Fox Cable’s Lou LaTorre sells more than ads
By Joel Topcik -- Broadcasting & Cable, 5/7/2006 8:00:00 PM
Lou LaTorre is a natural storyteller. Anyone who has been regaled with his yarns about the early days of Turner Broadcasting or a sales pitch on the “growth story” of a regional broadcaster would agree that the man knows how to tell a tale. It’s a gift that has distinguished LaTorre’s more than 25 years in TV-ad sales.
As president of advertising sales for Fox Cable Networks, LaTorre directs sales strategy and operations for channels including FX, National Geographic Channel, FSN, Speed and Fuel TV. Now entering his 10th year at Fox, he is bringing his creative flare to the challenge of finding new ways to sell Fox programming across a variety of new platforms.
“I’m probably more intellectually excited than ever before with this current market and all the emerging technologies,” LaTorre says.
But before finding his way to TV—or sales—LaTorre was an ad-agency man. After graduating with a B.A. in business administration from Baruch College in Manhattan, the Brooklyn native did stints at Ted Bates & Co. and Grey Advertising.
DRINKING THE KOOL-AID
Along the way, LaTorre discovered a passion for market research. He joined RKO General as research director of its West Coast group of seven stations, but he soon was encouraged to try selling TV-ad time. LaTorre saw a chance to use his affinity for data and research to distinguish RKO stations in their markets: “It was creating a compelling story and going out and telling it.”
But it was the “great story” behind Turner Broadcasting System (TBS) that led him to take up with the nascent cable system in 1979 as national sales manager. LaTorre relished TBS’ underdog status and the challenge of getting advertisers to see past the limited distribution to appreciate the desirably upscale cable audience.

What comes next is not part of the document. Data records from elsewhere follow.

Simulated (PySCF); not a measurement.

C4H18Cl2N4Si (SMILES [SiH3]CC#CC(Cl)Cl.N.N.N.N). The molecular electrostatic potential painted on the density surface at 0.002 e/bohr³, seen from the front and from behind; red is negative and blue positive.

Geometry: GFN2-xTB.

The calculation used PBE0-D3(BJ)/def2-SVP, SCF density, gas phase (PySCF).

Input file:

Meeting Ted Turner only deepened his enthusiasm. “I drank the Kool-Aid,” he says with a laugh. “Ted laid out the dream and what the future would look like, and I believed it.”
LaTorre went on to become executive VP of Turner Entertainment Group. He declined when offered the top slot in 1992 and left to start Prostar Entertainment, a satellite-encryption company. When the venture foundered over financing, LaTorre signed on with New World Communications to head up business development at the station group, and soon became president/COO.
When News Corp. acquired New World three years later, Fox Cable Networks tapped LaTorre to corral the sales divisions into a unified culture.
He promptly consolidated the far-flung force into one building and helped bring the cable-networks team in line with the other sales and programming units at News Corp. To this day, integration remains the credo as the company explores emerging platforms and advertising models.
“We collaborate as teammates across these division lines,” LaTorre says, noting recent projects with the new Fox Interactive Media unit. “Six years ago, we talked about product placement. Now it involves an entire marketing program that sort of wraps its arms around the content as it cascades across all of the distribution platforms.”
Indeed, LaTorre’s team is engaged early on with that content when devising marketing schemes, often when programs are in the pilot stage. LaTorre cites the recently unveiled “Rescue Me 2.5”—a mini-episode of the popular FX series to be offered with exclusive sponsorships on wireless, online and video-on-demand—as a product of the “creative thinking” he encourages.
Fox Broadcasting entertainment chief Peter Liguori, who worked with LaTorre as president/CEO of FX, praises his friend’s creative involvement: “He’s someone who really is invited in as more than just a sales person but truly as a business partner.”
For LaTorre, being involved at the programming level is essential to crafting a sales strategy. “Liguori would kid me that maybe I’d want to come out and write some of the scripts,” he says. “But I think it’s the only way to do it.”